2/10
Burn the Love Witch!
12 June 2016
I recently sat down to watch the "Season of the Witch" for the first time. It's an early 1970's film by George Romero that follows the exploits of a bored, neglected suburban housewife as she becomes involved in a world of witchcraft and murder. It was an entertaining slice of its era, and could probably be described as an early-ish feminist horror film. With it fresh in my memory, I was looking forward to seeing 2016's "The Love Witch" - directed by Anna Biller - which seemed like a perfect companion piece.

You could almost copy and paste the synopsis for "Season of the Witch" and substitute it for that of "The Love Witch", but instead of a suburban housewife, our protagonist here - Elaine, played by Samantha Robinson - is single, already a witch, and she wants a man. A perfect man. And she isn't afraid to use all the witchery in the book to get him, but things just seem to keep going wrong, and the men usually end up dead.

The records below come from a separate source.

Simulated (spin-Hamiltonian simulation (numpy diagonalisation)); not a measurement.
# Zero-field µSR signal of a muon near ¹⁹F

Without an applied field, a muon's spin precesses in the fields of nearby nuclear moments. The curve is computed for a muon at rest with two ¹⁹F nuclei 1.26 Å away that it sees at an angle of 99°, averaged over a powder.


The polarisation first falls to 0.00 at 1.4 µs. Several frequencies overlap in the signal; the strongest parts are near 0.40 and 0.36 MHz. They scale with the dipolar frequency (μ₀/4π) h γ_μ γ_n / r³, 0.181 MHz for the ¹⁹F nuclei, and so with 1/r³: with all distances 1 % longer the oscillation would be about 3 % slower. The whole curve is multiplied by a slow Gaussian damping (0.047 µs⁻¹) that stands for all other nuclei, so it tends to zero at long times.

On its surface, "The Love Witch" is a throwback to those bright technicolor melodramas of the 60's and 70's with occult themes like those in Romero's film. I'm not familiar with her previous work, but one look at Biller's filmography shows that she's made a habit of paying tribute to exploitation fare of the past, and visually she nails it.

Shot on glorious 35mm, "The Love Witch" makes one hell of a first impression. The colors are vivid and absolutely striking. The costuming and makeup are dead on, invoking flashbacks to the 1970's more successfully than most films that attempt a retro look. The set design is wonderfully garish and when you realize that Biller herself did just about everything - from directing to writing, costumes to makeup, production design to editing - it's hard not to be impressed.

I was totally on board at the beginning of the film. Elaine captures her first male victim in a long-winded but amusing sequence. There's a revealing, groovy sex scene, but the immersion is broken when you realize that the 70's bush is missing. Come on, the pubic hair should have been growing down their legs like gnarled thickets!

And with an inexplicable lack of hair, things start to fall apart. The downward spiral begins.

You begin noticing the strange on screen mix of vintage cars and brand new models. Is this the 70's, or some bizarre modern visual pastiche? Why? Things aren't quite gelling together as they should visually. There are a couple of shots that make use of the style and setting laid out so well in the first 25 minutes, but you can tell the production is quickly running out of steam.

Then... it happens. The movie stops dead in its tracks for a long, drawn out scene of dialogue that does nothing to further the plot. In fact, at this point in the film, there IS no plot. There is no drive. The audience might as well go home. Everything creaks to a halt as we watch and listen to flatly shot, mundanely written yammering that means absolutely nothing to the story as a whole.

I wanted to get my scissors out and trim this film for Biller. Sure, she's a one-woman cinematic army, wearing all the hats in the production - and I get that it takes a lot of effort to do that - but there's a reason why directors and writers aren't usually given the right to edit their work. I know, you wrote and you filmed all this stuff that in your heart is great, but you need to cut it down to make the movie watchable for us plebs.

At two hours long, "The Love Witch" is disastrous.

The script needs to be firing on all cylinders for this to work, but it never is. The proceedings are completely witless and droll. As the film drags the audience through long dialogue scene after loooooong dialogue scene, Elaine becomes insufferable. She really is a wretchedly selfish and unlikable protagonist. Her stilted, sedate line delivery and bemused look are frustrating to the point of disbelief, and the people around her wander through scenes like denizens of a poorly acted dream.

Ostensibly, the film is about the hold that women have over men with their sexuality... but you know what they say? Beauty is truly skin deep and the old adage applies to the film as well. The appeal of the visual style wears out its welcome by the halfway mark and what started out as unique, vivid, colorful and endearing becomes ugly and distasteful. It's like eating too much candy - the first few bites are great, but after indulging too selfishly, you end up with a stomach ache, which is usually followed by projectile vomiting and violent diarrhea.

About 20 minutes from the end, when you feel like the movie MUST be wrapping up soon, you're subjected to another long, tensionless dialogue scene, and it hammers home just how much time you've wasted watching this thing. When the end mercifully comes, it's mind- numbingly (and I hate to use the word) pretentious, but would you expect anything less after all that?

Go and watch Romero's "Season of the Witch" instead. It's not his best work, but it's not... this.

In closing, all I can say is... burn "The Love Witch".